Thursday, June 28, 2012

Thanks Jenna, for letting us know about The Need Fire

Hello everyone,

I hope you are all well. 

I'm sure there've been a couple times when I mentioned how much I enjoy Jenna Woginrich' Cold Antler Farm blog

And I'm telling you again today!  Below you'll read an excerpt from her upcoming book, Days of Grace.  She describes a ritual of beginning anew - after problems - within one's neighbourhood or community: the Need Fire.  Specific religions may be set aside; what's important is the "coming together to work through pain" and the work done by people to begin the Need Fire.

It is likely that many of you have been following the tragic events in Elliot Lake, Ontario, and hoped that the people trapped in the collapsed building would survive.  Like me, you might be struggling to remind yourself that families and neighbours and communities do pick themselves up, come together and continue after awful things happen ... and that the recovery takes many forms, unique to the people who come together.  Still shaking my head at the latest news coverage and the pain in the eyes of those whose loved ones died, Jenna's book excerpt helps me take a breath and feel a bit more centered.  I wish friendships to everyone in Elliot Lake who is affected by the deaths and the job losses. 

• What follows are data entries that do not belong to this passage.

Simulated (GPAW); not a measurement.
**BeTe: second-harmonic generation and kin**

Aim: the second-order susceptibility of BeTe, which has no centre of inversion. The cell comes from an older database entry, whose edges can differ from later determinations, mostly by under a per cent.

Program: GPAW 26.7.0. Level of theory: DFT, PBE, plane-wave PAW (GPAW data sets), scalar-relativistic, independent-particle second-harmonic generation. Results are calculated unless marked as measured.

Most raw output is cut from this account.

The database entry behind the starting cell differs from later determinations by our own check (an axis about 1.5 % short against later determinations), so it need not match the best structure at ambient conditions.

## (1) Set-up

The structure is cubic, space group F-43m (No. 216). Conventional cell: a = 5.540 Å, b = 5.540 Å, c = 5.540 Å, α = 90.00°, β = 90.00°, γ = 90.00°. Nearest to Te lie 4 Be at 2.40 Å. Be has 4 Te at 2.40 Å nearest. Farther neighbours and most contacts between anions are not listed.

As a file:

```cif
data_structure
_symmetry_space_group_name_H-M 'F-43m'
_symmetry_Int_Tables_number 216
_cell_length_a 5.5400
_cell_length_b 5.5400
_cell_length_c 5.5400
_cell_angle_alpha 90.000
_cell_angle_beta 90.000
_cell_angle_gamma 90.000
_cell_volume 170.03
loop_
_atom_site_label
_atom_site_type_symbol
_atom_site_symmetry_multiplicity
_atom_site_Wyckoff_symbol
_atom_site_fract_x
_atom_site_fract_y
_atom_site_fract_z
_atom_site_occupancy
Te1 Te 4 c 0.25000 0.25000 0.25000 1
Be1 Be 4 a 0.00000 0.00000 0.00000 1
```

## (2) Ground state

And I wish friendships for all of you.  I hope you find your own meaning in Jenna's post.

Best regards,

Why's Woman
 from Jenna Woginrich' blog, Cold Antler Farm   

"There’s an ancient tradition in the Scottish Highlands called Tein'-éigin (Tine-Aye-Gan), In English: The Need Fire. Whenever a group of farmers or clansmen felt a particularly bad patch of luck had hit their cattle or community, all the home’s hearth fires were put out and a new fire was started for all. This fire was special, incredibly so. It was a fire for the commons, started not with a match or fuel, but by friction. You needed to light embers with the traditional methods of rope against wood because it was a blaze to be earned. Once it got started in earnest it burned high and wet wood was added to create smoke. Lots and lots of smoke. Farmers would run their cattle or horses through it, a baptism and cleansing, a prayer on the ashy hoof. The smoke was supposed to heal, and all it touched would aid those in need.

After the fire was smoldering, prayers sent up to the likes of Brigit (Saint or Goddess, depending on personal leanings or time period)—everyone grabbed coals and burning logs from the common fire, and took it home to start anew. They lit their own hearths again from that ritual, knowing that the whole clan was there together in whatever happened. They’d deal with the cattle, the limping horses, the bad crops—they were a community and they had the embers to prove it.

I have yet to gather my own clan up here for a Tein'-éigin, but I can assure you this much, they would all come. Everyone will have different ideas about religion, some will have no faith at all, but the Need Fire isn’t necessarily about deity, it is about each person’s trust in the larger community. That as a group we are more and capable of support and the healing of each other than any household or farm alone is. If my farm hosted a Need Fire I’d know Jesus, Buddah, St. Brigit, and Gaia would be present in the hearts of the attendees. Each religion would walk us separately to our bonfire. All those beautiful internal fires of belief just add to its strength. Like different woods create different sparks and slow burns, they come as one under the heat of the moment, the need.

And whether your friends and family actually create a smoky fire in a state park or just meet for coffee, the point and spirit of the Tein'-éigin lives on. It’s about coming together to work through pain. We see examples of it every day: Town Meeting Night over in Vermont, Personal interventions with addicts, prayer groups in church basements, Rotary Club and Girl Scout meetings alike. These are all examples of common hearts and minds coming together in support and change for something bigger than themselves, something better. Perhaps it is the farmer in me, or the romantic, but I can’t see a difference in any of these examples. I see the same hope swirling from the smoke of a 1356 Bonfire in the Highlands and the steam coming off a coffee cup in a church basement’s AA meeting. Strength comes from community support, so does change for the better.

So, dear friends, who would light a Need Fire with you? Who are the members of your clan? If there is something you ache for, or wish to heal, why not gather the support of your people? It took moving to a farming community for me to fully understand the idiocy of self-suffiency. Either in survival or spirit, community is what has the ability to thrive.

You don't have to be a religious person to let the Tein'-éigin burn in your heart. You just need to believe that a better life is something worth believing in. May your clan light the way.
-Excerpt from Jenna Woginrich' upcoming book, Days of Grace.